The composer and conductor Beat Furrer is the star of this year’s MaerzMusik Festival. He will be conducting the Klangforum Wien (which he cofounded in 1985) for the festival opener, Salvatore Sciarrin’s impressive 1998 opera Luci mie traditrici ; then he’ll be premiering Wüstenbuch, his latest piece of “music theater”.
For this departure from his previous works (like 2003’s invocation and 2005’s FAMA), Furrer used a set of texts that all dwell on death and the desert, ranging from writing by the Spanish poet Antonio Machado and the Roman philosopher Lucretius to an ancient Egyptian papyrus (catalogue name “Berlin 3024”). The Swiss-born Furrer has never been in a desert, but he pictures them as “places of silence that make concentration possible”.
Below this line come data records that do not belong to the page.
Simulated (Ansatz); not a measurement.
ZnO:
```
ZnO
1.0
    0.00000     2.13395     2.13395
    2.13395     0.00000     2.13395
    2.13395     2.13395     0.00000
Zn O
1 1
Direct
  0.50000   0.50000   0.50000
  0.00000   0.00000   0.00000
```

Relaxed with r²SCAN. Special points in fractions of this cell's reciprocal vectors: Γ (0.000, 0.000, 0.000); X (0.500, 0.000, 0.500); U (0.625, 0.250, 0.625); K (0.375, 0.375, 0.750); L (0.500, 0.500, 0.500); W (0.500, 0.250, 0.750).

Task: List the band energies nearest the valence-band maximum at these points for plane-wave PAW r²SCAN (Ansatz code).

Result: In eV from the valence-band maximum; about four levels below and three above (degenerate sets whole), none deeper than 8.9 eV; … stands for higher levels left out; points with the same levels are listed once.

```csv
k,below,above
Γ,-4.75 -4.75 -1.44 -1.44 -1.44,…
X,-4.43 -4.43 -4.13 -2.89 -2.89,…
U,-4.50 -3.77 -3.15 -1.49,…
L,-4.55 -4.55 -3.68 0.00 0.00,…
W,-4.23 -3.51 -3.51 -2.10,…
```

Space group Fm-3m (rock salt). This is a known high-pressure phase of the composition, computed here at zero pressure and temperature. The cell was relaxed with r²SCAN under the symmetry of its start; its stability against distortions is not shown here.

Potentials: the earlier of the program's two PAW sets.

What gave you the idea to use those particular texts as a basis for your work?
The Egyptologist John Assmann asked me years ago if I would be interested in presenting some ancient Egyptian texts he had discovered in a theater, with music. I said yes, I would be interested, but that I thought it wasn’t possible to work with a language which no longer exists – because the language is written, but it no longer exists as a spoken language. But then I decided to search for other texts. I already had the idea for a musical form, so I searched for ones that dealt with the themes of the ancient text.
Wüstenbuch draws inspiration from the idea of the desert, from its expansiveness. How does this manifest itself in the music?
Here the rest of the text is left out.